Friday, January 13, 2023
Valley of the Sun A, 2nd Level (Sheraton Phoenix Downtown)
* noted as presenting author
Patrick Weber, PhD, Research Associate, University of Applied Sciences and Arts Northwestern Switzerland, Olten, Switzerland
Background and Purpose

Research has well documented the impact of direct homonegative behavior and indirect homonegative behavior (microaggressions) on the well-being of gay adolescents. To reduce homonegative behaviors among adolescents, there is a need for multi-perspective prevention and intervention strategies. To develop such strategies, it is important to understand the factors responsible for homonegative behavior.

Against this background, the present study aimed to identify predictors of direct and indirect homonegative behavior by developing and testing a comprehensive explanatory model.

The multifactorial theoretical model consisted of twelve individual-level factors and six context-level factors. Hypotheses included prediction of direct as well as indirect effects mediated by homonegative attitudes or general aggressive behavior toward peers. We controlled the model for gender, migration background, age, urbanity, and formal school level.


From September 2019 to January 2020, we visited 151 high school classes in 30 public schools of a cluster sample in the German-speaking part of Switzerland, and asked the 8th and 9th year students to participate in the survey.

Data were collected using an anonymous, self-administered questionnaire completed during school lessons. To capture direct (e.g. had made fun of a person who is gay) and indirect (e.g. had used phrases such as ‘that’s so gay’) homonegative behavior, we used two scales comprising five items each, that had proved to be adequate in a German-speaking context and showed good psychometric characteristics. Response options ranged on a five-point-Likert scale from 0="never" to 4= "very often". The internal consistency of these scales was good (Cronbach’s α=0.77/0.81).

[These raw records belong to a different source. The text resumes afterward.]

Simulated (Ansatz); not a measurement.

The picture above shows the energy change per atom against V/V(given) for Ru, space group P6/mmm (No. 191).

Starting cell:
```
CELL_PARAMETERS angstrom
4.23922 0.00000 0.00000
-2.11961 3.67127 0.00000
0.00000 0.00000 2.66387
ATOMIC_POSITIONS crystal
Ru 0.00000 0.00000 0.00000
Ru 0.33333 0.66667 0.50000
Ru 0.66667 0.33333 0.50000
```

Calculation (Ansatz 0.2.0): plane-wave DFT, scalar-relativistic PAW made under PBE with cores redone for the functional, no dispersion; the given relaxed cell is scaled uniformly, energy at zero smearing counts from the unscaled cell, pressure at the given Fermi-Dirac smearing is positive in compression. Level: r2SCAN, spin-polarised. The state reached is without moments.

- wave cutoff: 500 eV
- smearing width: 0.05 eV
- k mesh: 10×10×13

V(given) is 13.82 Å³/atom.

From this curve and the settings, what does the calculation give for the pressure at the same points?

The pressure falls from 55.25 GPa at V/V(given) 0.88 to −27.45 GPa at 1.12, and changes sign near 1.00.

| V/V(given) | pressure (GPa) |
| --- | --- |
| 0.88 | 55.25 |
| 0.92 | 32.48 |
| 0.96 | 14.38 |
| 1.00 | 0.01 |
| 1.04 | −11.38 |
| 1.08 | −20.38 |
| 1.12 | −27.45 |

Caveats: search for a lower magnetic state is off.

Data were analyzed using descriptive statistics and structural equation modeling (maximum likelihood estimation).


The sample included 2210 heterosexual adolescents, aged 12–18, 1149 in the eighth and 1061 in the ninth year of school, 45.9% female, 54.1% male, and 50.1% with an immigration background.

The following seven individual-level factors were found to be significant: negative cognitive attitudes toward gay men, aggressive behavior toward peers, religiosity, social dominance orientation, importance of one's sexual orientation, attitudes toward traditional masculinity, and empathy. At the contextual level, there are four factors: expectations of parents, expectations of best friends, homonegative school climate, and norms of respect in the classroom. In addition, the control variables gender (male) and migration background have a significant effect. All of these variables have direct and/or indirect effects on direct and indirect homonegative behavior. Together, they form the explanatory model for homonegative behavior in adolescents. (SRMR=0.0183, RMSEA=0.03 und TLI=0.98, adj.R2=0.25/0.48). Most of the predictors of the explanatory model showed medium to strong effects.


This is the first study that tested such a complex and comprehensive theoretical model. The tested model explained 25% of the variance in direct homonegative behavior, 48% of the variance in indirect homonegative behavior (microaggressions), 24.0% of the variance of aggressive behavior toward peers, and even 64.0% of the variance of negative cognitive attitudes toward gay men.

The findings provide a well-founded understanding of the mechanisms underlying homonegative behavior and provide leverage points for developing intervention and prevention strategies for adolescents.